Pushyamitra Shung and Vikramaditya: Jewels of Hindus

The second glorious chapter of the book deals with Pushyamitra Shung, who was also known as the destroyer of the Yavanas. According to Savarkar the decline of the Mauryan empire can largely be attributed to Ashoka, who after embracing Buddhism, had forgotten the elementary principles of the statecraft to maintain a strong army. He became such a great zealot of his new religion that he imposed rigorous penalties on all those who did not conform to Buddhism. He forbade even the killing of fish and fowl, depriving millions of people of their staple food. The horrible effect of Buddhism was that it dealt a heavy blow to the imperial might. This led to the rise of the revolt by the courageous commander Pushyamitra Shung against the effete king Brihadratha, who had succeeded Ashok. Shung beheaded King Brihadratha at the time of an army parade. Pushyamitra Shung was hailed by the people as their leader for this act of bravery.

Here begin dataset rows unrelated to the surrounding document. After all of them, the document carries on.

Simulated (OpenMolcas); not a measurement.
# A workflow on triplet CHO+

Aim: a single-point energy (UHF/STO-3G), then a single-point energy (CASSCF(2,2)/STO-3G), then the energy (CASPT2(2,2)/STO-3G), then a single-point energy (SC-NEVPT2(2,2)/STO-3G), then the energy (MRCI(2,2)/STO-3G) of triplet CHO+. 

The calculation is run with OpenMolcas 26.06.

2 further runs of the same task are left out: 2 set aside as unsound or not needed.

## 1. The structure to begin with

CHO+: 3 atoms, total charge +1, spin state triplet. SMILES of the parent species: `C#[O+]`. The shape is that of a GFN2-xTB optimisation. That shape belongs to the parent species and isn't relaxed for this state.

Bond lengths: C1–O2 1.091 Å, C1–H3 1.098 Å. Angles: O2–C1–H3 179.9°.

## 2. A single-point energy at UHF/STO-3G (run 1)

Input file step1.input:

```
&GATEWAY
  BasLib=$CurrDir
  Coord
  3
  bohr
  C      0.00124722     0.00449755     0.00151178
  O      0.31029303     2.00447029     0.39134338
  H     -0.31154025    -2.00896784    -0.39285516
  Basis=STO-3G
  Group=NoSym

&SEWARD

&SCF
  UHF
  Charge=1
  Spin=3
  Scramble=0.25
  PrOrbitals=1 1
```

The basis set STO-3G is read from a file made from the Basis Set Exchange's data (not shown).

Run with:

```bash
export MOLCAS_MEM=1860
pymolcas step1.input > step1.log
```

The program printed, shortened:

The third chapter navigates us through the reign of Vikramaditya, who has been described as the annihilator of the Saka and Kushan menace. Saka lived in Central Asia beyond Bactria (Baltic)in large wild gangs. The Sakas, Kushans and Huns entertained bitter enmity towards one another and were constantly at war. Around this time the naval strength of Indian kings, right from Kalinga to the Pandyas, the Cheras, the Cholas, and other south Indian rulers, was very strong. At this time the Malwa region had seen the rise of a powerful king like Vikramaditya, who started Vikram Samvat after his name. The emergence of Kanishka, his loyalty to Buddhism and thereafter abandoning of Buddhism by his grandson, Havishka is given in good detail in the book. The fourth epoch of the book narrates the Hunish onslaught and victory of Yashodharma. This period glitters in the lustrous martial achievement of the most daring and successful emperor Yashodharma.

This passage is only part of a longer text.